Playing with Pythagorean Triplets!

It's known that a PPT has hypotenuse of length $m^2 + n^2$ and legs of length $2mn$ and $m^2 - n^2$ , where $m,n \in \mathbb Z$ of different parity with $gcd(m,n) =1$ .

Let $ABC$ be a PPT, and let $r$ be its inradius. Let $s= \frac12 (a+b+c)$ . (s = semiperimeter of $\Delta ABC$ ). On one hand, the area of $\Delta ABC$ ) is $\frac12(2mn)(m^2 - n^2) = mn(m^2 - n^2)$ ; on the other hand, the area is $rs$ .

Thus,

$r = \dfrac{mn(m^2-n^2)}{s} = \dfrac{mn(m^2-n^2)}{\frac12 (2mn + m^2 - n^2 + m^2 + n^2)}$ $= \dfrac{mn(m^2 - n^2)}{mn + m^2} = n(m-n)$

Searching for a pair of PPTs with minimal $r$ , we find that:

(i) If $r=1$ , then $n(m-n) = 1$ , which implies that $n=1, m=2$ . Therefore, we have only one PPT when $r=1$ .

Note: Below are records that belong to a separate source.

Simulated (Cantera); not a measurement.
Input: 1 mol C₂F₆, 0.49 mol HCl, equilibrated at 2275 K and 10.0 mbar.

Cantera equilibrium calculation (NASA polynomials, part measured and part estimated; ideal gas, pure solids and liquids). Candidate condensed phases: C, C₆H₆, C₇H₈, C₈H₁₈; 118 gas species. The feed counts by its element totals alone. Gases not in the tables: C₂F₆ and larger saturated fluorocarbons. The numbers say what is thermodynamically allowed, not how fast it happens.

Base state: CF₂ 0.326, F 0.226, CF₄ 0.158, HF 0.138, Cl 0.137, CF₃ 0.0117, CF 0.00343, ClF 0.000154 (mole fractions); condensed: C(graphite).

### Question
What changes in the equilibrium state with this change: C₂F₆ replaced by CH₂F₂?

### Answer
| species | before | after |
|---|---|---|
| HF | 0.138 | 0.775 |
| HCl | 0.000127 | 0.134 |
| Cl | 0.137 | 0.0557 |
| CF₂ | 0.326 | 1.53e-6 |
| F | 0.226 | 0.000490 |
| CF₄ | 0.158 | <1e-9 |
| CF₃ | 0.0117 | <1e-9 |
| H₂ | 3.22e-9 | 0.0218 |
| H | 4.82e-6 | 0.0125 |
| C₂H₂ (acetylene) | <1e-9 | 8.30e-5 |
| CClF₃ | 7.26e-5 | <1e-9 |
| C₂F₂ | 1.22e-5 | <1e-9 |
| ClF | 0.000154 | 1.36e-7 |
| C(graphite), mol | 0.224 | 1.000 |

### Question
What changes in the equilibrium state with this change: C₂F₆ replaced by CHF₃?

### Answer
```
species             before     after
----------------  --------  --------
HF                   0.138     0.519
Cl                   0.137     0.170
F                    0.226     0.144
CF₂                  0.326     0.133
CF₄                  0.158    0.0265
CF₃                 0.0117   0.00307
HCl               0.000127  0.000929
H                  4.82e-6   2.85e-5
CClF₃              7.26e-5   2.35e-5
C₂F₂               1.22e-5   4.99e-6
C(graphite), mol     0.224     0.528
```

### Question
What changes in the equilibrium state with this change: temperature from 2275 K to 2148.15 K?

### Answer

(ii) If $r=2$ , then $n(m-n) = 2$ , which implies that $(m,n) = (3,1) \text{ or } (m,n) = (3,2)$ . Since 1 and 3 have the same parity, we again have only one PPT when $r=2$ .

(iii) If $r=3$ , then $n(m-n) = 3$ , which implies that $(m,n) = (=4,1) \text{ or } (m,n) = (4,3)$ . These lead to the required pair of PPTs.

Therefore the pair of PPTs having congruent incircles with minimal integer radius are the triangles with side lengths $(8,15,17)$ and the triangle with side lengths $(7,24,25)$ .

So $8+7+15+24+17+25=\boxed{96}$ .